Njenje Media News Editorial

The Peter Obi political phenomenon is a rare political awakening in Nigeria, a movement built on competence, integrity, fairness, and a clear rejection of the old order of godfatherism, manipulation, and political backstabbing. For millions of Nigerians, especially young people, it represented hope that politics could be done differently. It was not just about one man. It was about a new political culture, a new ethical standard, and a new possibility for the country.

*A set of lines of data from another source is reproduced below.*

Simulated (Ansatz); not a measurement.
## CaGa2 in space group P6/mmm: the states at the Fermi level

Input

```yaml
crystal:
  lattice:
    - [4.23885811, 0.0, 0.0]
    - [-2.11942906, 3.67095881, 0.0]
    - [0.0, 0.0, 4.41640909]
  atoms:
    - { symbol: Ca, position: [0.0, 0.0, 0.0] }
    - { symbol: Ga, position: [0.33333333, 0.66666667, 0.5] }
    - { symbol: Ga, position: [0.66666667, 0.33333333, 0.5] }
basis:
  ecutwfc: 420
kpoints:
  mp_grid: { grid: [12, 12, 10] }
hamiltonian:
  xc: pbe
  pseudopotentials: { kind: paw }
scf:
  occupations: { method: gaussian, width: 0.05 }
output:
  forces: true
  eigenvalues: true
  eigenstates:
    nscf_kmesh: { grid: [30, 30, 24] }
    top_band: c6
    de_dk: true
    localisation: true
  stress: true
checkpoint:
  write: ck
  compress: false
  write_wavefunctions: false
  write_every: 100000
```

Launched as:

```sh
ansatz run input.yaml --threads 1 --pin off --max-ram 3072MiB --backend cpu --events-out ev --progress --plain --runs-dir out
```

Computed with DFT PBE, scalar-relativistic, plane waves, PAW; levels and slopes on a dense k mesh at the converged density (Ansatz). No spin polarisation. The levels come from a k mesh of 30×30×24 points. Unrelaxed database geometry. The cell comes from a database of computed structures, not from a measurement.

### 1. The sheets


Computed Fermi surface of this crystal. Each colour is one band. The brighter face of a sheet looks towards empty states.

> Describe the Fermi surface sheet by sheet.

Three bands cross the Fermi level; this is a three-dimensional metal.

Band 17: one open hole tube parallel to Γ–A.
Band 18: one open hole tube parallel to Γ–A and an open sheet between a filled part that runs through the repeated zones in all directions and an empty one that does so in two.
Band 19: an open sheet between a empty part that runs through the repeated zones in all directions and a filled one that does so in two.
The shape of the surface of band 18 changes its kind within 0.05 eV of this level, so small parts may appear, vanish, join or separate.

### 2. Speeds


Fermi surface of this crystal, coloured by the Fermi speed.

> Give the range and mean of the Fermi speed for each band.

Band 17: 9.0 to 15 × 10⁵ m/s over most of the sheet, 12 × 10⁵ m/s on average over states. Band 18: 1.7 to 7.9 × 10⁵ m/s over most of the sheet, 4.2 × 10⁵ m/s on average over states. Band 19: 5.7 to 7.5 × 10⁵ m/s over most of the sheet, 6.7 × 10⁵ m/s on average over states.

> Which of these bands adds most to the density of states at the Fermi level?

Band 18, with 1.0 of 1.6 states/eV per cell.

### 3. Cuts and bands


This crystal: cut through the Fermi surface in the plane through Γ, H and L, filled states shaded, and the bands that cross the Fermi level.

That is why the developments inside the Nigeria Democratic Congress (NDC), particularly in Anambra State and across the Southeast, have left many supporters deeply disturbed. What is emerging is not merely ordinary party disagreement. It is a painful pattern of internal betrayal, one that appears to be carried out by some of the very people who should have been Obi’s strongest defenders. The saddest part is that several Southeast political leaders, including a former governor of Enugu State, a former governor of Imo State, a professor from Enugu who was reportedly personally drafted to assist with the Anambra primaries, and a former senator from Anambra, are alleged to have worked against Peter Obi’s interests and defied his instructions. According to angry supporters, these are not outsiders attacking the project from afar. They are insiders weakening it from within.

That is the most dangerous kind of sabotage, because it wears the mask of loyalty while quietly serving another agenda.

At the centre of the outrage is the handling of the Idemili North and South Federal Constituency primary, where supporters of Uchenna Harris Okonkwo, son of the late Senator Annie Okonkwo, have cried foul over what they describe as a deeply compromised process. Senator Annie Okonkwo was one of Obi’s earliest and most reliable allies, a man who stood by him when it was not fashionable to do so. He invested time, trust, influence, and political capital in the vision long before it became a national phenomenon. For many supporters, his son, who is a serving member of the House of Representatives, should have been treated with honour, dignity, and fairness. Instead, they say the process was twisted against him in favour of other interests, who allegedly paid billions by a Northern Governor.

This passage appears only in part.